Wednesday, October 27, 2010

Obama makes racist remark

Black Republicans Demand Obama 'Bus' Apology
By: David A. Patten

Black Republican leaders are demanding that President Barack Obama apologize for what they consider a racially insensitive remark that he made on the campaign trail this weekend. During a campaign swing the president said, "We don't mind the Republicans joining us. They can come for a ride, but they gotta sit in back."

Dr. Timothy F. Johnson, the black Republican who heads the National Black Republican Association, told Newsmax in an e-mail Wednesday that Obama should immediately apologize for the offensive reference to the Jim Crow era.

"Once again the president is perpetuating the racism that exists, and [is] portrayed by the so-called Civil Rights organizations and their leaders," Johnson stated. "Americans are sick and tired of these divisive statements the president continues to make," he added. "Our first objective is November 2, 2010. "Next is to find the next president of the United States, and retire President Obama to Chicago, Hawaii, or Kenya in Nov. 2012," stated Johnson.

Johnson is not alone in finding the president's "sit in back" remark offensive. What if a Republican president had made such a remark? asked Fox News contributor Monica Crowley. She said it would have triggered an uproar from Al Sharpton and Jesse Jackson. "I think after the Civil Rights movement of the 1960s, riding in the back certainly does have some Civil Rights and racial overtones to it, and you can't tell me the president of the United States wasn't aware of it when he said it," Crowley said Wednesday on Fox News. "I found his comment there appalling [and] I found his refusal to address it in a straightforward way also appalling."

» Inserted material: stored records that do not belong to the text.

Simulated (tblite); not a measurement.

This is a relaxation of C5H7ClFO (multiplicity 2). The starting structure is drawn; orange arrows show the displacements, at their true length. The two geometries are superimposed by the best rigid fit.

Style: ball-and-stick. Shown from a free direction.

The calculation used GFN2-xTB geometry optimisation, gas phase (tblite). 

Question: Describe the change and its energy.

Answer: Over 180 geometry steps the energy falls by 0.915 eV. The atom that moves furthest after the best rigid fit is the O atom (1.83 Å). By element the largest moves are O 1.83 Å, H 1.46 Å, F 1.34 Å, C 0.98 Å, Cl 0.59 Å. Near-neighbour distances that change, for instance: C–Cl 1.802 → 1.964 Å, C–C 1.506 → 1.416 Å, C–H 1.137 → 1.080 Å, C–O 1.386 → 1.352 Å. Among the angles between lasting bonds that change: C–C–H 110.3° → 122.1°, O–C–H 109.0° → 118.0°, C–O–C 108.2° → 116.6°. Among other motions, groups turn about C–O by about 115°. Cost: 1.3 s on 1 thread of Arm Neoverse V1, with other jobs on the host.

The "sit in back" remark is part of a pattern of increasingly divisive rhetoric from the president in the run up to the midterm elections, Crowley said. In one recent example, on Monday President Obama urged Latinos to "punish our enemies" during a Univision broadcast. “If Latinos sit out the election," Obama said, "instead of saying, ‘We’re gonna punish our enemies and we’re gonna reward our friends who stand with us on issues that are important to us,’ if they don’t see that kind of upsurge in voting in this election, then I think it’s gonna be harder . . . "

Crowley added: "This is nothing new. Ever since this man became president nearly two years ago now, he has constantly used this kind of incredibly divisive rhetoric. He seems to forget that he's no longer campaigning. "He's the president of the United States. The president is supposed to be the president of all the people, even those who disagree with his agenda and who disagree with him," Crowley said.

White House press secretary Robert Gibbs did not shy away from the controversial "sit in back" statement when asked about it in a press briefing. He portrayed it as part of the ongoing metaphor that the president has used to assert Republicans drove the economy into a ditch. “The president said this weekend that the Republicans are going to ride in the back and the middle class will be in the passenger’s seat,” Gibbs said.

In a none-too-subtle jab he added: “We’re certainly concerned with backseat driving.”